I am upset about something is putting it mildly. It has nothing to do with me, and will soon subside, so for those who care about me, please don’t be worried. The last time something like this happened, I had built up so much rage, that it drained me to a point that I couldn’t move out of my bed for a whole evening. That was almost 2 years ago. This time thankfully, I am just about upset. It was something that I knew shouldn’t be happening, but I knew would eventually happen, and as you might have guessed, has begun to happen. Well, I have seen the start of it at least. Simply put, it was what somebody I care about and look up to in certain aspects, said and did and what those suggested words implied that triggered an emotional response within me. I could either laugh it off and join in on the joke. Or I could ignore it, and pretend that it didn’t bother me, acting as if nothing was wrong. Or I could make my displeasure known.

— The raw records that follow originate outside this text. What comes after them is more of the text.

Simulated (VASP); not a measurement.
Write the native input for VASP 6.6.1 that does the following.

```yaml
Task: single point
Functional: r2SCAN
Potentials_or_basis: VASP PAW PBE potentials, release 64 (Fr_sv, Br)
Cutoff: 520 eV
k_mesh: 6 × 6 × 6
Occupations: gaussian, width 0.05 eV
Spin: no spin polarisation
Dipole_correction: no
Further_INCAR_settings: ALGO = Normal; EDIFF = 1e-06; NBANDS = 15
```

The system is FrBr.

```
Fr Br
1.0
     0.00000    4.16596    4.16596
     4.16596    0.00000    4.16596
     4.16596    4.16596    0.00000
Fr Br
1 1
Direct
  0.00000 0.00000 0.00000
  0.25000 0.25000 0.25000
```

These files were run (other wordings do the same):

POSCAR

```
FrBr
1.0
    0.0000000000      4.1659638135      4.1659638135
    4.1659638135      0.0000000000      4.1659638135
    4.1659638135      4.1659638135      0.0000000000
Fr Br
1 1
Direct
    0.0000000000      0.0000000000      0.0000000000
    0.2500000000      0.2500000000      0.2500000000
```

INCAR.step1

Uncharacteristically, I spoke to the person concerned regarding it. I told him my issues with what had happened. It wasn’t easy. Maybe, it was just the fact, that very few times in life do I allow myself to interfere in the private lives of somebody else. Even those close to me. What somebody else does,
is that person’s business. Each person’s morality for any actions that involve that person and their interactions with other consenting adults, in the private confines of their lives, and that what is not illegal, is that person’s own business, and I don’t consider myself anybody special to challenge or question those actions. So, whenever, I am forced to question somebody else’s actions, I am at a disadvantage, because I lack the necessary skills, finesse, and the tact to do it in the right manner. Depending on the intensity of my discomfort level of somebody else’s actions, i try to avoid it, by ignoring that it ever happened, or just phase that person out of my life. Especially if there is a chance of that person not paying any heed to what I was saying, and continued doing whatever “wrong” (as perceived by me), that they were doing. I have only ever phased out two people out of my life before, and it hasn’t been the easiest thing in the world. But I found that option much easier than confronting them with my issues with their behaviour. And in this particular case, it meant questioning a person, who has much superior verbal and rational skills that I, a master of oratory and rhetoric, and I knew that it wouldn’t be easy. Going by past experience, I should have just ignored it, let things go on the way they were going, and eventually just phase him out, as difficult as it would have been, citing the reason to myself, that I couldnt’ stand a person who I felt was ill-treating somebody else, and therefore didn’t seem to care about anybody other than himself. The tough part was, it wasn’t a person I would want to offend on the worst of days, least of all because I consider him a close friend. He forces me to think about things in ways that I had never thought of before. But, it was more than that. Over the years, I have genuinely begun to respect and like the person, in spite of all his flaws, which he himself is well aware of, and does nothing to hide or make excuses for. He is what he is, and he has no qualms about it. If ever there was a person who was comfortable in his own skin, then this was him.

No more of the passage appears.